March 04, 2003 The Nissan Evalia concept car, making its world-wide debut at the 2003 Geneva Motor Show, combines all the practicality expected from a conventional mini MPV with the excitement more usually associated with a compact coupé. The design, from Nissan Design Europe in London, is a study for the next Tino and features double-hinged barn-type doors with no central B-pillar.
The front mask graphic is one of the high points of the exterior. Nissan has been developing this flying wings theme since the mid-nineties but this is the best interpretation of it so far. Both front and rear lamps are located in the fenders and follow the vertical design of the 350Z sportscar. The headlamp design, underscored by the bar of neon DI lamps jutting into the trapezoid nostrils, comprises a very strong and memorable front face.

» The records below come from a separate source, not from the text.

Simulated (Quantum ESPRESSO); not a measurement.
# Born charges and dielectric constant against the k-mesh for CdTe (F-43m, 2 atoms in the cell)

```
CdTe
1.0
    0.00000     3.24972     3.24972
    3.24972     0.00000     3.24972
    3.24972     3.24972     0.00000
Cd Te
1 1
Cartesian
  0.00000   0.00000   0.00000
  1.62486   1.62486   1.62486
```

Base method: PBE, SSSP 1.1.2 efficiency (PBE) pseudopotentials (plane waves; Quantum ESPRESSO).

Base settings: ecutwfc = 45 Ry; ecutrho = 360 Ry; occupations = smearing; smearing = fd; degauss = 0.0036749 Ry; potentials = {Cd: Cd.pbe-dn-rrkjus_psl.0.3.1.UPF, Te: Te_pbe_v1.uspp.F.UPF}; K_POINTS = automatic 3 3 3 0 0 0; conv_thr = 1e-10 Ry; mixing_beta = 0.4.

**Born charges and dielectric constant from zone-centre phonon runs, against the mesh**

At the rear, the tailgate extends deep into the roof with a wide wraparound rear window. Interestingly, some observers felt there are faint echos of the Renault Koleos about the way the side DLO and roof come together with crossing shutlines and the surf-tail roofline but then, its a sister company of Nissans.
Inside, the taste is Modern and Minimalist according to Principal Designer Martin Uhlarik. Evalia has four deeply sculpted floating seats supported on a central support rail and sports an integrated child seat which lifts out to double as a baby buggy when locked onto a three-wheeler chassis. The dashboard theme is that of a biplane wing with separate storage cartridges contained within it that slot into a combined fridge/microwave unit. These can be filled with personal provisions such as fruit, drinks or baby food enabling parents to feed toddlers en-route. Diffused lighting in white or orange can be changed to suit the drivers mood, adding another sensory dimension to Evalia. A couple of final touches: the steel blue leather used on the IP and doors uses a new laser-cut technique to create a graduated fan pattern and the trunk features 99 trackballs which electrically retract once the luggage is smoothly rolled in.
If the flavour of this concept can be maintained into the next Tino, Nissan could well be onto a winner.